Appendix C. Storage-Control Processor Event-Log Error Codes

This appendix lists the hexadecimal error codes and messages that can appear in the storage-control processor unsolicited event log. The messages are given in numerical order.

SP error codes fall into these groups:

The 0x800–series codes indicate transient events, typical of mass storage systems, from which the storage system recovers. These messages are not included in this appendix.

Many 0x801 messages, however, indicate a problem with either a disk module or SCSI bus. If these messages refer to the same disk module, that disk module is reaching the end of its useful life. If they refer to disk modules on the same SCSI bus, the SCSI bus or components that affect the bus are becoming problematic.

0x601 (SP Powerup; Rev 0x%08x)

The system is coming up.

0x602 CRU Enabled

The specified disk module has been enabled and is ready for use. This message appears after you rebuild or register the LUN to which the module belongs.

0x603 CRU Rebuild Started

The storage system started rebuilding the RAID 5, 3, 1, or 1/0 LUN to which the disk module belongs, or the disk module is a hot spare.

0x604 CRU Rebuild Complete

The storage system has finished rebuilding a RAID 5, 3, 1, or 1/0 LUN.

0x608 CRU Ready

The specified drive module is powered on and ready for binding or registering the LUN to which it belongs.

0x610

The disk module could not be physically formatted, and thus cannot be used in the storage system. Make sure the disk module is a valid model. If the model is valid, then consult your service provider for recovery steps.

0x621

The storage system has begun the background checkpoint verification of the accuracy and completeness of the disk module parity check data. This message may appear after you replace an SP or transfer control of LUNs from one SP to another.

0x622

The storage system has completed background checkpoint verification of the accuracy and completeness of the parity check data in a RAID 5, 3, 1/0 or 1 LUN.

0x630 Fan Installed

The storage system has detected that a fan module has been installed or replaced.

0x631

The storage system has detected that a VSC has been installed or replaced.

0x633

The storage system has detected an increase in a fan's speed, perhaps because temperature rose or another fan failed.

0x634

Speed of a fan has returned to normal.

0x635

Virtual sector data error. The storage system has detected a data inconsistency in a disk sector.

0x636

BBU was removed from the storage-system chassis.

0x637 BBU Recharging

BBU is recharging.

0x638 BBU Enabled

BBU has become ready.

0x639 System Cache Enabled

Storage-system cache has become ready.

0x640

The storage system has finished reconstructing the disk mirror.

0x641

Background rebuild operation has aborted before it was complete.

0x643 SP Initializing

The storage system began formatting this disk module.

0x644 SP Inserted

A peer (second) SP was detected in this chassis.

0x650 CRU Signature Error

CRU signature error occurred.

0x654 Cache Dumping

The storage system has started dumping the storage-system cache to the vault disks.

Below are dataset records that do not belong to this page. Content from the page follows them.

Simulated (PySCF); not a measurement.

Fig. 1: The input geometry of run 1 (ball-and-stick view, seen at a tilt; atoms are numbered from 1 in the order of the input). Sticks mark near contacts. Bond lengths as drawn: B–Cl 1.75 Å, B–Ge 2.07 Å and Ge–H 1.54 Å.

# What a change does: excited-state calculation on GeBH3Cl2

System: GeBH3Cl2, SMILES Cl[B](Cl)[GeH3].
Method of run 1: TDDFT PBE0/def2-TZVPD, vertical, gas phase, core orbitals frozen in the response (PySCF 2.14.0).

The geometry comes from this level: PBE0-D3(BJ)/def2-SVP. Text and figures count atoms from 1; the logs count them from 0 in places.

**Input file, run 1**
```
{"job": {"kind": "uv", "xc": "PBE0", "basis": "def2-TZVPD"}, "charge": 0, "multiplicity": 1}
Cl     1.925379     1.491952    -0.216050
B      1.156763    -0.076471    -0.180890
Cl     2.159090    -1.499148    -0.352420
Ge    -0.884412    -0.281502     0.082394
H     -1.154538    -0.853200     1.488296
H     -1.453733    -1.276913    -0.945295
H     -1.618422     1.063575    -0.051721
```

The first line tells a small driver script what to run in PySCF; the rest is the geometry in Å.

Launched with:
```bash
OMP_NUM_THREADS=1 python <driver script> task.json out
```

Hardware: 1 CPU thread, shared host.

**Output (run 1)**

0x657 Cache Dumping Completed

The storage system has finished dumping the system cache to the vault disks.

0x658

Storage-system caching was enabled by the storage system or system operator.

0x659 Cache Disabled By User

Storage-system caching was disabled by the storage system or system operator. The storage system disables caching if the BBU is not fully charged or an SP, vault disk, or fan fails; see error 0x908.

0x660 AC Power Failure

After an AC power failure, the storage system dumped the cache to the vault and turned off power to the BBU (it does this to minimize drain on the BBU).

0x663

BBU self-test started.

0x664 Cache Disabled By BBU Test

In preparation for its weekly BBU test, the storage system disabled caching. This message is followed by a 0x663 message.

0x665 0x666

The storage system detected change to a single SP (0x665) or dual SP (0x666) configuration.

0x667 0x668

Host cache is recovering or has recovered. The storage system started recovering the cache (0x667) and finished recovering (0x668).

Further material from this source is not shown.